As the description below of the ball premises will show, the defendant's insured was undoubtedly negligent in creating a concealed hazard in the throne platform from which Mrs. Levert fell. The substantial questions of this litigation concern whether this negligently-created hazard was a proximate cause of Mrs. Levert's injuries and, if so, whether her recovery is barred by any negligence or lack of care on her own part.

There is very little dispute between the parties as to general legal principles involved or as to the facts of this litigation. Thus the issue is whether, applying these legal principles to the virtually undisputed facts, the negligence of the defendant's insured is, as a matter of law, the sole proximate cause of the accident from which Mrs. Levert's injuries resulted.

I. Liability of Occupier of Premises to an Invitee.

The duty of an occupier of premises to an invitee is to exercise reasonable or ordinary care for his safety commensurate with the particular circumstances involved. The occupier thus owes a duty to avoid reasonably foreseeable danger to his invitee and to keep his premises safe from hidden dangers in the nature of traps or pitfalls in that they are not known to the invitee and would not be observed and appreciated by him in the exercise of ordinary care. This includes the duty of reasonable prior discovery of such unobservable dangerous conditions of the premises, and correction thereof or a warning to the invitee of the danger.
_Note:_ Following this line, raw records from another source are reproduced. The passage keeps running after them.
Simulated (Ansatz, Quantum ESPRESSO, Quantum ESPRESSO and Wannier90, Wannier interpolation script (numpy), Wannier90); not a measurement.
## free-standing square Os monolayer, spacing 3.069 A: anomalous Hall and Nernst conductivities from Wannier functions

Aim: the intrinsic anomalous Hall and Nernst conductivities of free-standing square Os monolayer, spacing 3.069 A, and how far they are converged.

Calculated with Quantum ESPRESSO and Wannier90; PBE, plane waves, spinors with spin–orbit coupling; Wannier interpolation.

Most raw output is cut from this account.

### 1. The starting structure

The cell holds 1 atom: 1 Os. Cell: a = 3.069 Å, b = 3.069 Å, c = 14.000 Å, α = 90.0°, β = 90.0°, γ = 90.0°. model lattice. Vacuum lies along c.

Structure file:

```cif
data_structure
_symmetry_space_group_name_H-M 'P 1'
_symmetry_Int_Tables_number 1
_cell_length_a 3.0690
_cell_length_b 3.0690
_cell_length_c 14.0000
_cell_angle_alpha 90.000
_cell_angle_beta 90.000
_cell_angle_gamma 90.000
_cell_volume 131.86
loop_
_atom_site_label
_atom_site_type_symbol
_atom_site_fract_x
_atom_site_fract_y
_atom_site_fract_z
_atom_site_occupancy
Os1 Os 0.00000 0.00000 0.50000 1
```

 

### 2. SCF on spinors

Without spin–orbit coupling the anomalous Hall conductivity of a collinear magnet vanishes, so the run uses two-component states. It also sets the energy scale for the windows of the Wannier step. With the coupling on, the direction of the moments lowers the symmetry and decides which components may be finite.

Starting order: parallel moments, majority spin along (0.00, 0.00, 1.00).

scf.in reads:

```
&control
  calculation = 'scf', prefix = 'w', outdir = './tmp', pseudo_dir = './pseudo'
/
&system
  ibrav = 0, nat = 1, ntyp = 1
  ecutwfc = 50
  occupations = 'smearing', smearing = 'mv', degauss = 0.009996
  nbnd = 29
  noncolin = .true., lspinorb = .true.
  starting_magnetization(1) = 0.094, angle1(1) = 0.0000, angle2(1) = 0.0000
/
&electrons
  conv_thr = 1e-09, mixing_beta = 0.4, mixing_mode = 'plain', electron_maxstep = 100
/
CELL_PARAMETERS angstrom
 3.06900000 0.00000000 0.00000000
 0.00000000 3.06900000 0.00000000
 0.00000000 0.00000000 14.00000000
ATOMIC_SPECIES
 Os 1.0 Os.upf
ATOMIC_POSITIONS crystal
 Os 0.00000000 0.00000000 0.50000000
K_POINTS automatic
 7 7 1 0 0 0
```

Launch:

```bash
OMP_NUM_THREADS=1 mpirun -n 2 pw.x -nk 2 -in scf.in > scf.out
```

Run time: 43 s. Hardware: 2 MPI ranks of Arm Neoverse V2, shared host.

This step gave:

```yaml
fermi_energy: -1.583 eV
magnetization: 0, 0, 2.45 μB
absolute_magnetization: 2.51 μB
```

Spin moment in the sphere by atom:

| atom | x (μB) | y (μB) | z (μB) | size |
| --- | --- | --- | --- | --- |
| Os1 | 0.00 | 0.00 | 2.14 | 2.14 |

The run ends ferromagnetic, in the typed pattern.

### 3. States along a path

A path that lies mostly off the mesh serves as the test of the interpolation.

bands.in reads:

On the other hand, the occupier does not insure an invitee against the possibility of accident. The invitee assumes all normally observable or ordinary risks attendant upon the use of the premises. The occupier is not liable for an injury to an invitee resulting from a danger which is observable or which should have been observed by the invitee in the exercise of reasonable care, or from a danger which the invitee should reasonably have appreciated before exposing himself to it.

See: Cassanova v. Paramount-Richards Theatres, Inc., 204 La. 813, 16 So.2d 444; Sherrill v. United States Fidelity & Guaranty Co., La.App. 3 Cir., 132 So.2d 72; Bowers v. Lumbermens Mut. Cas. Co., La. App. 2 Cir., 131 So.2d 70; Alexander v. General Acc. Fire & Life Assur. Corp., La. App. 1 Cir., 98 So.2d 730; Crittenden v. Fidelity & Cas. Co., La.App. 2 Cir., 83 So. 2d 538; Roca v. Prats, La.App.Orl., 80 So. 2d 176.

II. The Facts.

The ball was held in the National Guard Armory in St. Martinville. At one end of the ballroom was situated a three-level platform. On the narrow top tier was situated a throne for the Mardi Gras king and queen, and to this top tier steps led from the ballroom floor. It was from this top level that Mrs. Levert fell and sustained severe injuries during the evening.

Across the back of the entire stage-platform was draped a satin material which hung perpendicular to the floor of the ballroom. This satin curtain concealed the rear walls of the ballroom and also concealed that, between the rear of the platform and the walls of the ballroom, there was a space—i. e., that the rear of the platform was not flush with the walls of the armory and that, consequently, on the other *814 side of the curtain there was hidden a five-foot drop from the throne-level of the platform down to the concrete armory floor below.

This top tier was comparatively narrow, four feet wide by four feet long. On it was situated only a draped throne with a draped back. However, the throne itself was actually composed of two small dresser stools draped with a satin material; the back of the throne was actually just a satin cloth material also, so that a person leaning backwards against it would find no support but would instead fall through it (as did Mrs. Levert). The two small stools, which underneath the concealing satin material formed the only weight-bearing portion of the thronelike structure, were not fastened to the platform. There was no guard or railing across the rear of the platform preventing a fall from the dangerous drop off its edge concealed behind the curtain across the rear of the platform.

After the Grand March and the unmasking, the king and queen and their court vacated the platform, and various patrons moved up on it. No attempt was made to prevent access of patrons to the platform. There was no warning of any kind that, concealed behind the seemingly solid backdrop of the platform, was a dangerous fall from the unguarded edge of the platform behind the curtain.

In response to a signal from a couple occupying the throne on the top tier, Mrs. Levert, in her rabbit costume and just unmasked, went and sat teasingly on the man's lap. Someone below called him; he rose to leave; Mrs. Levert sat in the seat in the throne he had just vacated; it turned over, and she was precipitated through the curtain and over the unguarded edge and down to the concrete floor five feet below.

III.

Able counsel for the defendant-appellant forcefully argues that the cause of the accident was not the hazard created, but was rather the fall of the stool when plaintiff sat upon it. It is argued, thus, that, even assuming the defendant's insured created a hidden hazard in the nature of a trap, nevertheless such was not a proximate cause of the present accident, because it was not causally related to the fall of the stool when the plaintiff sat upon it.

The negligence of the defendant's insured consisted of creating in the throne perch, to which access of the patrons was freely permitted, a substantial and foreseeable hazard to them, through the flimsy (but apparently solid) seating near the edge of what was actually a dangerous drop concealed by the curtain from the observation of the patrons, who however might reasonably have supposed that behind the curtain was the solid wall of the ballroom instead of this dangerous drop.